Union president Chris Shelton previously challenged AT&T and other big firms his union bargains with to add the $4,000 annual increase Trump said each worker should expect to workers’ paychecks. None did.

“We expected AT&T to invest in our communities and customers, and to create more jobs, as the Republican tax plan promised,” Cummings said. “Instead, AT&T is cutting jobs and working people face layoffs and an uncertain future.”

District 6 also filed labor law-breaking charges against AT&T with the National Labor Relations Board, arguing AT&T violated its district-wide contract, covering workers in Missouri, Kansas, Texas, Louisiana and Arkansas.

Progressive lawmakers want to revive trust-busting

Four Democratic lawmakers want to bring trust-busting back into the U.S. economy, or at least start to do so.

Reviving government’s historic role to break up monopolies also would give workers more leverage, according to the Open Market Institute, a think tank that cited a 2016 White House Council of Economic Advisers report noting “the increasing concentration of economic power ultimately ‘leads to redistribution’ [of income and wealth] from workers to employers.”

U.S. Reps. Keith Ellison (D-Minn.), David Cicilline (D-R.I.), Pramila Jayapal (D-Wash.) and Mark Pocan (D-Wis.) are co-sponsoring the 21st Century Competition Commission Act (HR4686), which would create a commission “charged with investigating the impact of corporate mergers and increasing market concentration” modeled on a pro-competition, anti-monopoly panel FDR set up.

“This bill aims to analyze all the ways monopolization has made our economy worse for working families, and help our government use existing antitrust laws to fix it,” said Ellison, a former co-chair of the Congressional Progressive Caucus. Pocan now co-chairs the group.

The commission would probe “increasing market concentration across all sectors in the economy” and order regulators “to take stricter action to break up enormous corporations and encourage competition.”

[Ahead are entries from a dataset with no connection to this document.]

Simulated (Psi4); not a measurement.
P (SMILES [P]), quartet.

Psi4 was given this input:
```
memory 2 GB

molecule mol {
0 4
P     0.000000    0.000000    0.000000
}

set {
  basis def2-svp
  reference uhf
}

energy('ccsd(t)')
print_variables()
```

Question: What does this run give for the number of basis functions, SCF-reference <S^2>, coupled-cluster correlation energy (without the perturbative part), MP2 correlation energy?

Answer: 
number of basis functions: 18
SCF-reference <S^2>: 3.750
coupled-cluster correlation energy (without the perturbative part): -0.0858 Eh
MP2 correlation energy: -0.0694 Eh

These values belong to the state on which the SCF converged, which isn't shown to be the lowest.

International sports union leaders unveil bill of rights for players

Sports labor leaders including unions representing U.S. baseball, basketball, football and hockey, this winter unveiled a 17-point bill of rights for players, including the right to organize and bargain collectively, to freely speak out on issues without fear of retribution, and equal pay for equal work.

The World Players Association, part of the Uni global association of unions in various fields, drafted the bill of rights. It also would ban discrimination by “race, color, birth, age, language, gender, sexual orientation, disability, pregnancy, religion, political opinion,” caregiving responsibility, “property, or any other status.”

The 40 union leaders include Tony Clark of the Major League Baseball Players Association, Don Fehr of the NHL Players Association, and DeMaurice Smith of the NFL Players Association.
“The men and women who play sports did not choose to give up the basic human rights we would want for every worker,” Smith said.

Georgetown University reverses position, refuses to recognize union

In a turnabout from action of two weeks earlier with another group of workers, Georgetown University management refused to voluntarily recognize the American Federation of Teachers, which a majority of its research assistants and teaching assistants want.

The announcement came two weeks after Georgetown’s 500 adjunct professors ratified their second contract with the university, represented by the Service Employees.

The unionization drive by Georgetown’s RAs and TAs has been going for almost a year.